Friday, June 18, 2010

China Mountain Zhang

by Maureen McHugh, 310 pages

Very engaging, great piece of sociology in here. Has the courage of convictions to imagine a Chinese-dominated America as plausible extrapolation rather than just a red scare, and delivers a lot of great concepts in the interplay of history, ideology, science and acceptance. Basically it’s a story about outsiders, those that because of identity are excluded from main conventions in some way (homosexual, racial minority, physically disfigured). It becomes a story about how prejudice and social pressures operate in a world different than the present, but certainly with a lot of parallels.

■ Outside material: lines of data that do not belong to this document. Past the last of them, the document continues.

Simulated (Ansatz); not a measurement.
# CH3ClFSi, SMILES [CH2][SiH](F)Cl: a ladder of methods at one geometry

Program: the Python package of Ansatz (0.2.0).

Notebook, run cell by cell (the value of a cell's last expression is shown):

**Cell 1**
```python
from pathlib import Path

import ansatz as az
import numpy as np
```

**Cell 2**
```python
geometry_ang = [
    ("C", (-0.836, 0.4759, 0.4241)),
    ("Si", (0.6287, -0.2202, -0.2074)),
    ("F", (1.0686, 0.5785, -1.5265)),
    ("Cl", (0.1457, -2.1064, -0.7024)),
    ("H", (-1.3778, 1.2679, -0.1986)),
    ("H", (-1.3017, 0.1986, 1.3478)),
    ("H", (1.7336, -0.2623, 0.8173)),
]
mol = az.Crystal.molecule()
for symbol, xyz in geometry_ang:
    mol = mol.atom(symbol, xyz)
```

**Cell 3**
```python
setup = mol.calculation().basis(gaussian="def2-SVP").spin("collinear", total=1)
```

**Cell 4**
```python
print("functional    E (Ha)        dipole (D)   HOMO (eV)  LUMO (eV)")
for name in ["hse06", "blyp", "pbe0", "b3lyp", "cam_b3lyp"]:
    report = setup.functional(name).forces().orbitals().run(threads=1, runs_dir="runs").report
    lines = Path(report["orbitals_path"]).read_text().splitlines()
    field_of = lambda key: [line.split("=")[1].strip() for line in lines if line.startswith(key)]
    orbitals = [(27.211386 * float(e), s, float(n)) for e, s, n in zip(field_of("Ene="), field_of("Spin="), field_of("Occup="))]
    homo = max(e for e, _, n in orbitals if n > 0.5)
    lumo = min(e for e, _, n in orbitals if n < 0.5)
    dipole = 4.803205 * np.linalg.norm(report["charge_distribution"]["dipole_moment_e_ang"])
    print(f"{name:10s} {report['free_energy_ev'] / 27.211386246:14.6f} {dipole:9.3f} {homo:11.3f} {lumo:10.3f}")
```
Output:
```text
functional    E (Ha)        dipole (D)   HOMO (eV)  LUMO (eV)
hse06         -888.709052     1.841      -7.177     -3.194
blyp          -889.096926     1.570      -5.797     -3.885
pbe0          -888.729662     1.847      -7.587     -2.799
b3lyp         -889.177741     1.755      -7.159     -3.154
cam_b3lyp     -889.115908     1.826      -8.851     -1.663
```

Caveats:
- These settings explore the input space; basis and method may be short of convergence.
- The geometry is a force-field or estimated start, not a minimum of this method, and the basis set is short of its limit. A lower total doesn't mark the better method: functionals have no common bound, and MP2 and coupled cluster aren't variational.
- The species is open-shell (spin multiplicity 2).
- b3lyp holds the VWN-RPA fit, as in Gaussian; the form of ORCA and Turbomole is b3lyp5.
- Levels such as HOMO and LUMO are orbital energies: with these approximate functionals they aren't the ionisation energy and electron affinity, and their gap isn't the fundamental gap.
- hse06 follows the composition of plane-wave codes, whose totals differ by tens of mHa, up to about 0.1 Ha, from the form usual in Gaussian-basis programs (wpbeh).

A kind of soft-politics model, reminded me a lot of parts of the Mars Trilogy, with a much briefer and tighter focus, and with the formal argumentation aspects toned down. Very much about the working out of history, showing a wide-ranging environment with social forces that ended things up in a particular place, and the struggle of different characters to figure out the context. Notably here there may not be any right answers, and the ability of people to move beyond the surface into wider complexities is not absolute. It also reminded me of River of Gods, with multiple viewpoints, a rich and non-exoticized non-Western setting, and new tech alongside character archetypes. There are also patterns of success unique to McHugh, especially in showing hybrid identity effectively--the dominant protagonist as "passing for Chinese" and homosexual, an outsider not directly identifiable as such. That whole narrative strand and the reflections in the forced commune are at the strengths of the book, making it one of the more thoughtful pieces of science fiction I've encountered of late.

Looking at the records, it seems this was nominated for a Hugo in 1993, but lost out to a Fire Upon the Deep/Doomsday Book tie. I'd say Vinge's piece should have been the winner for that year (without Willis' accompanying, needless to say) but McHugh's is almost as significant a contribution. It’s the type of book that really shows how categories of excellence in science fiction don’t need to be mutually exclusive, that one can have complex, well imagined technical detail and great characterization and a rich future environment that’s not merely a reinvention of the current geopolitical status quo. Beyond doing all these constituent elements quite well (which they are) it’s MucHugh’s blending of alls these into a compelling story that really make her work stand out. It’s subtle, it’s intense, it’s thoughtful. It’s also depressing at times, when it shows the very difficult fates that trap people we’ve grown to care about, linked to pressures too wide to really overturn. Still, on the whole the book is too complex and human to be really bleak, providing a level of understanding into the processes that makes even the harsher elements have a kind of historical context. It’s not hugely optimistic but neither is it revelling in despair, it feels like all good literature like it has things of value to teach. As well there are a lot of very specific character moments that feel true to the invented personalities, and that add a level of intimacy in approaching the larger world.

Better than: Air by Geoff Ryman
Worse than: Lavinia by Ursula K. Le Guin. And, as the title of the blog and my specific review of Le Guin’s book indicate, when I’m making of point of indicating something is less quality to Lavinia, that generally menas it’s very high quality indeed.